New Jersey Attorney Disbarred for Role in Ponzi Scheme
Attorney Matthew Marino was disbarred last month for his role in a Ponzi scheme run by his brother, a former executive of Bayou Group LLC.
The disbarment comes after a years-long suspension that has prevented Marino from practicing law for nearly six years.
Marino pled guilty to one count of misprision of a felony in 2008 after admitting he was aware of the Bayou’s Ponzi scheme and helped conceal it with bogus audits. His brother, Daniel Marino, pleaded guilty to conspiracy to commit investment adviser fraud, substantive investment adviser fraud, mail fraud, and wire fraud, resulting in a 20-year prison sentence.
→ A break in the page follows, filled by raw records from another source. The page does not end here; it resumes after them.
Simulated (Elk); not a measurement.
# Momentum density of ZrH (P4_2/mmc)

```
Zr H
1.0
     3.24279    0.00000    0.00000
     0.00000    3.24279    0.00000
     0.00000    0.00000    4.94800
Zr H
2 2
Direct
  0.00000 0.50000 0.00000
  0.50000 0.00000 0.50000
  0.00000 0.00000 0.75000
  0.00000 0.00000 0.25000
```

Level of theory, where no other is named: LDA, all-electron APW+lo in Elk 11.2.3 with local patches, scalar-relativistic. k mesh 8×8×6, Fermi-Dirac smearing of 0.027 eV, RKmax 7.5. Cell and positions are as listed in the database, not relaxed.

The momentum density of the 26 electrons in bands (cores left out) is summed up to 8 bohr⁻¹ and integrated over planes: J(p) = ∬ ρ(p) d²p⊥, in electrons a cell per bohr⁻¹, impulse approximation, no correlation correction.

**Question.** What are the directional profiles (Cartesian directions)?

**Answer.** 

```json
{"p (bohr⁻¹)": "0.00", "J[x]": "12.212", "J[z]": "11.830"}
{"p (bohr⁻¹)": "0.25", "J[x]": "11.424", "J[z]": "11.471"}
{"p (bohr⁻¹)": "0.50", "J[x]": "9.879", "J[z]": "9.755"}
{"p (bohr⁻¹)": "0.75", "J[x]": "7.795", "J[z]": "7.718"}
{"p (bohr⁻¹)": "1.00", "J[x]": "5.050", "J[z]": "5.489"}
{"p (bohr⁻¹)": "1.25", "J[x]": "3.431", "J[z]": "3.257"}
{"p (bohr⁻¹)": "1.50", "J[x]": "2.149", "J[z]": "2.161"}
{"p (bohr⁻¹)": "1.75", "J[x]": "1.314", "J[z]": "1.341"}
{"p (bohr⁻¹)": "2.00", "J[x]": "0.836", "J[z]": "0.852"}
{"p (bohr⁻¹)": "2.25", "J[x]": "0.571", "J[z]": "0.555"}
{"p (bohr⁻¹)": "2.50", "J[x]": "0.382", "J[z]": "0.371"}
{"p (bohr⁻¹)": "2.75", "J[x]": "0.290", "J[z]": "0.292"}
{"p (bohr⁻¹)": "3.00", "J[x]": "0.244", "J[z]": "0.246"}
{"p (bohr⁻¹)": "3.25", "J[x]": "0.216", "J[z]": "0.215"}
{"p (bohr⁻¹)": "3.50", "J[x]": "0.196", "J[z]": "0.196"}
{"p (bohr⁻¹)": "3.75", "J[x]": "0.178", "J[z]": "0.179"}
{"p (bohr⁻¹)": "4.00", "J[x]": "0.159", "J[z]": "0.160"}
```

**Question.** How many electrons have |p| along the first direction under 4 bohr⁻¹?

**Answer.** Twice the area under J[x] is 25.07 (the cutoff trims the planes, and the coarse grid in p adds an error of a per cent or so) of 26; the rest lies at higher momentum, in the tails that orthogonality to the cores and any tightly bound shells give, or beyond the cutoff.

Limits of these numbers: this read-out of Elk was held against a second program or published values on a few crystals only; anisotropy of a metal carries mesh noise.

Matthew Marino had been practicing law in the state of New Jersey for 20 years at the time of his suspension. He was sentenced to 21 months in prison and required to pay $60 million in restitution—equal to the amount the Bayou Group accepted in January through August of 2005, when Marino was part of the coverup.
The order calls for Marino’s name to be stricken from the roll of attorneys, permanently restraining him from practicing in the state, and requires seizure of all funds held in his name and for him to reimburse the Disciplinary Oversight Committee for costs incurred.
The Bayou Fund, LLC was established back in 2006 as a hedge fund with $1 million and an office in the basement of Samuel Israel’s home. Daniel Marino, a certified public accountant, acted as bookkeeper for the new group. Within two years, the fund had racked up major losses, according to the New Jersey Supreme Court. Daniel Marino suggested using their commissions on trades to pay investors to keep up the appearance of profit, Law360 reported.
Eventually the commissions were not enough to make up for the losses, so the Bayou fund invented an independent auditor—with Matthew Marino’s help. The Bayou founders terminated the independent accounting firm’s services and had Daniel Marino prepare a sham audit of the fund. This sham audit was performed under the name of a fictional Manhattan accounting firm, Richmond-Fairfield Associates. Monthly and quarterly reports sent to investors showed false positive rates of return, and these successful reports were used to convince potential investors of Bayou’s “proven track record.”
Matthew Marino was put in charge of developing a North Carolina office for the fund, as well as various personal errands for his brother. The leaders of the fund continued to make risky and even illegal investments, often without the knowledge of Bayou investors.
Matthew Marino was then put in charge of the “RFA office,” including picking up the mail, checking messages from Bayou investors, paying bills from the RFA checkbook, and copying fake financial statements. He even assisted his brother in setting up the accounting firm as a limited liability company.
According to court documents, Matthew Marino knew the fraud existed by January 2005. He helped his brother conceal the illegitimacy of RFA during Israel’s divorce proceedings. He also put together fake documents to prove that RFA was not tied to his brother.
Nearly 400 investors contributed $500 million into Bayou funds, and almost 290 of those investors lost over $300 million.
The Supreme Court of New Jersey Disciplinary Review Board wrote that Marino violated RPC 8.4(b) and RPC 8.4(c), constituting the commission of a criminal act that reflects adversely on the lawyer’s honesty, trustworthiness, or fitness as a lawyer, as well as conduct involving dishonesty, fraud, deceit, or misrepresentation.